The Commissioners for Cleveland, North Yorkshire and Durham have, upon the advice and recommendation of the Chief Constables for their respective policing areas, agreed to bring formal collaboration in respect of Police Dog support to a close.

Date 18/12/2019


The decision follows changes to the operating model that were implemented in 2018, and takes into account the proven efficiency and effectiveness of the revised arrangements.

The Dog Support Unit has delivered benefits and has maintained a level of operational resilience in respect of police dog assets shared across the three police forces. This has weathered the financial pressures faced by each of the forces.

The recommendation of the Chief Constables is that the collaboration has delivered a level of benefits but that these benefits can be maintained without formal collaboration. The maintenance of formal collaboration across the Evolve geographical area is considered by the Chief Constable to hinder or impact on future benefits.
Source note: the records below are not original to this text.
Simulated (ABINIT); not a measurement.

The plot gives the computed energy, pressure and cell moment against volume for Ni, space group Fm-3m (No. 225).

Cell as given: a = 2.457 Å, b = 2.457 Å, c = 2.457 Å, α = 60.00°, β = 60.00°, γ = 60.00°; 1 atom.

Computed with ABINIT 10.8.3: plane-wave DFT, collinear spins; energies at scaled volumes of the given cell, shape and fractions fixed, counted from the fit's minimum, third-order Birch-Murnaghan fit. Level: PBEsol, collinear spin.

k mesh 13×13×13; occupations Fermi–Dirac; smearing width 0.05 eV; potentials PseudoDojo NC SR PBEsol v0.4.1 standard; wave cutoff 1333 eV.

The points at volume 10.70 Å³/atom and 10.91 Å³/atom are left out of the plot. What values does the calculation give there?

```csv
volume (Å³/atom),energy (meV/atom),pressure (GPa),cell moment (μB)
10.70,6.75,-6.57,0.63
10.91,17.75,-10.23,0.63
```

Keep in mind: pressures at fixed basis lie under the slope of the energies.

The dog support unit has operated under revised arrangements since its operating model was varied in 2018, by a formal agreement between the three Commissioners and the Chief Constables. The recommendation of the Chief Constables is that following the successful operation of the varied arrangements, the revised operating model should be reintegrated into the individual forces permanently.

The rationale for the Chief Constables’ recommendation is set out below:-

  1. Different financial and overall efficiency outcomes have been achieved in each force area.
  2. Line management efficiencies have been difficult to sustain for all parties to the collaboration.
  3. A number of legal challenges have arisen, connected directly and indirectly with dogs support, during the period of the formal collaboration. In the judgement of the Chief Constables these have impacted on the cohesion and alignment of the joint unit and in turn impacted on the ability of the unit to deliver the full benefits anticipated at its inception.
  4. The geographical span of the formally-collaborated Unit has generated a disproportionate wellbeing impact on staff who are required to deploy across three force areas.
  5. There has been an impact on the resilience and capability of the Dog Support Unit, in light of some of the above factors, which has meant that the ability to deploy with maximum effectiveness has been adversely affected and this is considered to have resulted in calls for service being difficult to meet.

The Commissioners recognise that the collaboration has provided benefits in improving the design, implementation and planning for collaborative units in order to realise maximum benefits. The unit has delivered a joint governance structure which has demonstrated the benefits of close collaboration and the journey to alignment of culture within collaboration teams, has highlighted the need to support teams entering into a collaborative arrangement throughout the change process and post-implementation.

As a matter of law, Commissioners are required to keep collaborations under review to ensure that collaborations continue to deliver specific benefits and sustain those benefits.

The Commissioners are also required to consider the recommendations of their Chief Constables on matters which relate to the Chief Constables’ operational independence. The delivery of the Dog Support function falls within the operational independence of the Chief Constable and as such recommendations of this kind made by the Chief Constables must be considered carefully by the Commissioners.

In accordance with the Evolve Collaboration Agreement a formal Exit Protocol will be agreed, regulating the transition period and ensuring that the formal collaboration ends on terms which are efficient and effective and which build upon the benefits delivered by the formal collaboration. The Exit Protocol will be published. The Exit Protocol is intended to come into effect on 31 December 2019 (the date for ending the formal collaboration) and to remain in effect until 31 December 2020.

The Commissioners recognise the commitment and the valuable professional service provided to the communities of Cleveland, Durham and North Yorkshire by the Dog Support Units and are assured by the Chief Constables that no reduction in Police Dog support will result from their recommendation.

Mutual aid arrangements will continue to operate across the three Force areas, to meet particular operational demand.

Decision Record

The Commissioner agrees the disaggregation from the current collaboration model into an individual North Yorkshire police dog unit.


Julia Mulligan
Police, Fire and Crime Commissioner for North Yorkshire

Statutory Officer Advice

Legal, Management and Equality Implications

Having read this report and having considered such information as has been provided at the time of being asked to express this view, the Chief Executive is satisfied that this report does not ask the PCC to make a decision which would (or would be likely to) give rise to a contravention of the law.

Financial and Commercial

The Commissioner’s Chief Finance Officer and S151 Officer has advised that there is no appreciable financial impact arising in respect of this decision.